The bigger the boy ...
The male money blind spot is a little less obvious.

"The biggest risk for men, and it's kind of a new risk, is men's egos, men keeping up with men and bragging about how much they've earned in the market," Hayden says.

"People don't talk about these things. Everyone brings his or her own money behavior from home and we think that is the way to do it."

Guys also tend toward a curious quirk when making buying decisions.

"Men will say, 'I need a new computer.' No, you want a new computer because it's faster, it has more bells and whistles," says Hayden. "Men move those things they want into an investment category, 'This is a good investment.' And then they can't even enjoy it, they can't go, 'Oh, this is so much fun!' Everything is a serious need and everything is an investment. What men need to do is kind of ease up a little bit and enjoy what they're actually able to provide for themselves."
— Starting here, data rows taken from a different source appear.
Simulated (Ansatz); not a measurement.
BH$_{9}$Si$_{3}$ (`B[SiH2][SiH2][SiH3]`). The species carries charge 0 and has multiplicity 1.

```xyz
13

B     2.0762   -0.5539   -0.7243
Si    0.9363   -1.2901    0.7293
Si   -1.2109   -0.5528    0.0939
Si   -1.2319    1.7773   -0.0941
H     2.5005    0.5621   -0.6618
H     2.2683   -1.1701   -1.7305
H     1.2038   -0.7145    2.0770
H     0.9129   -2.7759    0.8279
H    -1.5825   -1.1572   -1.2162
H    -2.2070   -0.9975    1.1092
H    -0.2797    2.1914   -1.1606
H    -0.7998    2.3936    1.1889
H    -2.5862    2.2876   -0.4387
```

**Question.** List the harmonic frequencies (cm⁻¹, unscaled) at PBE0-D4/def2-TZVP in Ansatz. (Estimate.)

When it comes to spending, Hayden says it's about a draw. Women spend their money gradually over time, and men spend it on a number of big things. "They spend really big to show off because there's a lot of ego risk on men today to do better than the next guy," she says.

New money role models
If any of this even remotely fits you or your significant other, join the club. Hira says 46 percent of male respondents said money worries interfere with their relationships and 55 percent of the women said managing money troubles interferes with their lives at work.

Our biggest collective money blind spot may be our unwillingness to talk openly about it.

"People don't talk about these things. Everyone brings his or her own money behavior from home and we think that is the way to do it. Then we struggle in our relationship until we settle on something that neither one of us is really happy with, instead of sitting down and deciding how it will be done in our house."

Hayden agrees.

"Where people are struggling is they still have the old socialization, but they're living their lives differently. We have two people putting in eight- and 10-hour days, we have much higher standards for partnership and intimacy than our parents did, we have much higher standards for child raising, for ourselves and our homes. Our standards have changed entirely, our roles have changed, and yet we still have this socialization model that is archaic. What couples are trying to do is to figure out new models. It's wonderful, but it's very hard."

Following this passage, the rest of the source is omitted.